MADISON - Sixty-seven players on Wisconsin’s fall camp roster are redshirt sophomores or younger, including an eye-popping 45 players that are in their freshman year of eligibility.
Tindal has been a steady presence working at cornerback with the second-team defense, opening up a possibly of him playing in third-down situations, while Figaro has shined working at safety with the starting defense.
“The older guys are teaching me everything I need to do,” said Figaro. “(I’ve learned to) just play hard, be aggressive and do the little things right. I was always a humble guy, always a hard-working person. I always worked hard for everything.”
One of first five freshmen to shed their black stripe and earn their motion W, Figaro has impressed coaches with his intuitiveness, quickness and ability to read keys. In Wisconsin’s first scrimmage, Figaro jumped an out route for an interception off classmate D.J. Gillins that he returned for a touchdown.
Finishing his high school career with 117 tackles, nine sacks, seven interceptions and 13 pass breakups, Figaro – listed at 6-foot, 179 pounds - has adapted well to Wisconsin partly because he was a member of three Massachusetts Division 1A state championship teams at Everett (MA) High.
“Our head coach was the best head coach in Massachusetts,” said Figaro. “He was always pushing us every day and always working hard. We had a fast-paced offense, so everything was always fast.”
Tindal (5-11, 174) came in with a similar high school pedigree – finishing his career at Boyd Anderson HS in Fort Lauderdale, FL, with 150 tackles, 10 interceptions and 13 pass breakups- but didn’t gloss over the fact that his first college football camp hasn’t been a picnic.

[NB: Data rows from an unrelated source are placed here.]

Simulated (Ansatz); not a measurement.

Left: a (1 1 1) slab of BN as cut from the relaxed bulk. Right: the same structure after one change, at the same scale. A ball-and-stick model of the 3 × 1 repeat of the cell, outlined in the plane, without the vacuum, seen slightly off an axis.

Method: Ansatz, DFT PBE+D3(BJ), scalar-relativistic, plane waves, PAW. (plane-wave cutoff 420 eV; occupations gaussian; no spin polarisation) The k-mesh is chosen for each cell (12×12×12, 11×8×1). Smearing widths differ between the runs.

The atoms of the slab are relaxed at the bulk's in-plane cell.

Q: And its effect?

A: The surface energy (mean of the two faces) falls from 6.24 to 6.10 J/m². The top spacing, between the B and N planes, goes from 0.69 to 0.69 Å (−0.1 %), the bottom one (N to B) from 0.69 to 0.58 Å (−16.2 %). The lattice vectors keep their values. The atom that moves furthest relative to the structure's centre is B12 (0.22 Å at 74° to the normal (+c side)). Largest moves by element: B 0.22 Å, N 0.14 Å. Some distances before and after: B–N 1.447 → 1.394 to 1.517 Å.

“This camp is about the hardest thing I’ve ever been through,” said Tindal. “Now it’s not just me that’s good on the field, it’s everybody. I’m playing against a lot of great talent from other states. The adjustment to be accountable for our own actions is big.”
To make it through, the duo have banded together with other classmates and position players to go over film study and hold each other accountable. Figaro and Tindal both turned down multiple BCS offers to come to Wisconsin (Figaro picked UW over Michigan State, Syracuse, Vanderbilt and others, while Tindal switched his commitment from Indiana) after falling in love with the school on official visits.
“This place is amazing,” stated Figaro, looking around at Camp Randall.
According to Tindal, the young group wants to be known as game changers, always hustling to the ball carrier and trying to force turnovers.
“(Turnovers) could change games,” said Tindal. “It’s about working hard. Once I started doing that, I felt I adjusted well.”
“I don’t want to make mistakes but it happens,” added Figaro. “I just want to be a better player, more focused and pay attention to the little things by following the leaders.”
The secondary was already expected to be one of the strengths of the roster entering the fall, especially with the Badgers having to remake much of the defense’s front seven. The Badgers return cornerbacks Darius Hillary and Sojourn Shelton and safety Michael Caputo, whose versatility, aggressiveness and instinct have rubbed off on Figaro.
“That’s a player,” said Figaro. “I haven’t seen a player like him before. You have to try to feed off his energy. I can try to play my own game, but I can learn a lot from him because he’s been here the longest. He knows what he’s doing and the right things to do.”
While Figaro leaned on Caputo, Tindal was taught by junior Devin Gaulden. Assigned as Tindal’s big brother, Gaulden – healthy for the first time in his collegiate career – is putting together a solid camp and will likely open the season as Wisconsin’s number three cornerback.
“He really taught me everything I needed to know,” said Tindal. “I am glad Coach Andersen put Devin as my big brother because he didn’t show any animosity toward me. He just took me under his wing and showed me what I needed to do to work hard, lead by example and not giving up.”
Hampered by a lack of depth in the secondary a year ago, Wisconsin was caught in a bind in certain coverage packages late in the season when trying to slow teams with standout wide receiving groups.
Targeting the secondary in the 2014 recruiting class, the goal was to rebuild depth among the defensive backs to put multiple coverage cornerbacks on the field in certain packages. With the season fast approaching, Wisconsin appears to have taken steps toward that goal, thanks to Figaro and Tindal.
“The goal as a group is to get everybody ready,” said Tindal. “You never know when your name will be called. In the game of football, people do get hurt. Anybody could go down, so you have to be ready.”